7th February 1964: The Beatles break America. And badly.
Some anniversaries are unforgettable, indeed the 6th of February to a Manchester United supporter of a certain age would always be a date as memorable as one’s own birthday, but fused with those dismal images of the stricken Elizabethan airliner and the accompanying pictorial roll call of the victims.
The 9/11 disaster, without the Americanised mnemonic would be probably be recalled as another iconic image, rather than a particular day, that signified abysmal loss.
An anniversary whose date won’t mean much, but whose picture certainly will, involves another aircraft. This time it’s a Boeing 707 that, as far as we know, goes on to fly many more trouble-free miles as a transatlantic clipper. Just over forty-seven years ago Flight 101 lands at New York and on board are a British rock 'n'roll band. They are photographed descending those Pan-Am steps whose blue confident logo was irretrievably and fatally stamped on the hellish images from Lockerbie in 1988. To a wage-earning musician in America in those days, from lounge jazz trios, doo-wop groups to bourbon-laced crooners, it was a day that would profoundly affect their collective futures.
America, the home of jazz and rock and roll, had managed, by its sheer wealth of material, talent and entrepreneurial chutzpah, to turn entertainment into an industry.
Literally owning the copyright on post-war popular culture, they had successfully exported the experience of a rich, limitless, American life. A style of living that had such potency for the young inhabitants of drab, bombed-out Britain.
America had spawned Rock 'n' Roll; they had given us Elvis, Buddy Holly, Little Richard, Chuck Berry and Jerry Lee Lewis. We had, er, Lonnie ‘Putting On The Agony’ Donegan, Joe Brown, Adam Faith and, of course dear Cliff…
How secure those American performers must have felt. Singing their real American Rock 'n' Roll in their real American voices. Would anyone have bought a Marty (Kim’s Dad) Wilde record in Manhattan? It’s doubtful that his face was ever shown on American television or his music ever played. Why would it be? Those Brits; how sweet, they must have thought.
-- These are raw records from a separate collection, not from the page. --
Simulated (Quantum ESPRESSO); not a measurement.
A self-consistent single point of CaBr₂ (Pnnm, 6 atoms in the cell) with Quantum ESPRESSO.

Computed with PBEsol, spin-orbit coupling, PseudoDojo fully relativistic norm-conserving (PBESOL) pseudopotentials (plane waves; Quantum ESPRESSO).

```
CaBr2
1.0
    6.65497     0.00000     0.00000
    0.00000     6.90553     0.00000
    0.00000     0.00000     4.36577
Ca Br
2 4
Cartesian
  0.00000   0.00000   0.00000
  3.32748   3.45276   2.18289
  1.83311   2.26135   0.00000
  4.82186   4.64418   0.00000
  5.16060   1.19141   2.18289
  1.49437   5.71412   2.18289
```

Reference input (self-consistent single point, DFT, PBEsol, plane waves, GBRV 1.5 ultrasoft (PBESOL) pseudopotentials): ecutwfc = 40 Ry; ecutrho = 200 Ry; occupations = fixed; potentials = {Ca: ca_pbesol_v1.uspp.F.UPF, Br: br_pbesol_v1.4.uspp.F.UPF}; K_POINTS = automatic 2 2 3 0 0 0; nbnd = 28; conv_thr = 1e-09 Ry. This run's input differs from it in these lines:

How sweet indeed, until 7th February in 1964, when 3,000 fans greet the American Clipper Flight 101 from London delivering The Beatles to America.
To anybody who was a young teenager the image is unforgettable – John in his leather cap, the band bemused, embarrassed, even – but the date is a statistic that means little compared to the incredible figures that chart their fortunes after clearing Immigration.
They had broken the gates of the citadel, and within a week had changed Rock 'n' Roll for all time.